Where to Invest $1,000 When TSX Stocks Are at All-Time High

If you are looking to invest for the long term, here are some of the top TSX stocks that offer decent return potential.

| More on:
A stock price graph showing growth over time

Image source: Getty Images.

Since last year, TSX stocks at large have rallied almost 35%, marking one of the most remarkable recoveries in decades. Canadian markets are currently loitering close to their all-time highs. But does that mean stocks will correct soon?

Probably not. Impeding economic recovery, re-opening hopes, and stronger corporate earnings growth will likely continue to boost stocks even higher. Of course, challenges like uneven recovery and inflation still pose a threat to the ongoing rally. However, upbeat indicators still dominate bearish ones that suggest a great track for stocks ahead.
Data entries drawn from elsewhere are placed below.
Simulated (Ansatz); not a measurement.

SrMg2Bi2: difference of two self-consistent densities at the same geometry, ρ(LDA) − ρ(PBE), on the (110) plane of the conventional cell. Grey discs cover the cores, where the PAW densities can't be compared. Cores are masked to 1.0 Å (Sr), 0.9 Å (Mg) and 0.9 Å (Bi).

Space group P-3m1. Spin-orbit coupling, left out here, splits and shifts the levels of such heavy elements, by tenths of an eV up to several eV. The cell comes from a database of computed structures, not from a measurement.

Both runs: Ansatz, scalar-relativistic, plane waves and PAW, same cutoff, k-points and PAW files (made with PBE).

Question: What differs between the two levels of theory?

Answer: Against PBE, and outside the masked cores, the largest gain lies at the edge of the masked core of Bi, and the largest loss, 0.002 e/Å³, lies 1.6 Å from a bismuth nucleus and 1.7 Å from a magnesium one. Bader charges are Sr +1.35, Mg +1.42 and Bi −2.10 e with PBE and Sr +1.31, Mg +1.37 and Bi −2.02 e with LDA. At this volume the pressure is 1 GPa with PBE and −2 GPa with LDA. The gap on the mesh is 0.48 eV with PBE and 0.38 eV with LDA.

If you are looking to invest for the long term, here are some of the top TSX stocks that offer decent return potential.

goeasy

Very few stocks are currently trading at attractive valuations. Top consumer lender goeasy (TSX:GSY) is one of them. It is up 55% so far this year and 250% in the last 12 months. Despite its vertical run-up, the stock still looks undervalued and offers handsome growth prospects.

A $2 billion company, goeasy provides secured and unsecured loans to non-prime customers. It has seen superior growth in the last two decades, driven by consistent profitability. goeasy completed the acquisition of Lendcare, a point-of-sale consumer finance company for $320 million, last week. The acquisition will expand goeasy’s product base and geographical footprint, which should bode well for its earnings growth.

Canada’s non-prime lending market is valued at around $196 billion. Interestingly, goeasy has significant growth potential in this underserved market, because the country’s Big Six banks generally do not cater to this segment. A healthy balance sheet, robust risk management, and attractive valuation make GSY stock an attractive pick in these kinds of markets.

Enbridge

Consider Enbridge (TSX:ENB)(NYSE:ENB) for stable dividends and decent capital gains. If you invest $1,000 in ENB stock, it will make approximately $70 in dividends every year. The dividend payout will increase every year, as the company increases its profits.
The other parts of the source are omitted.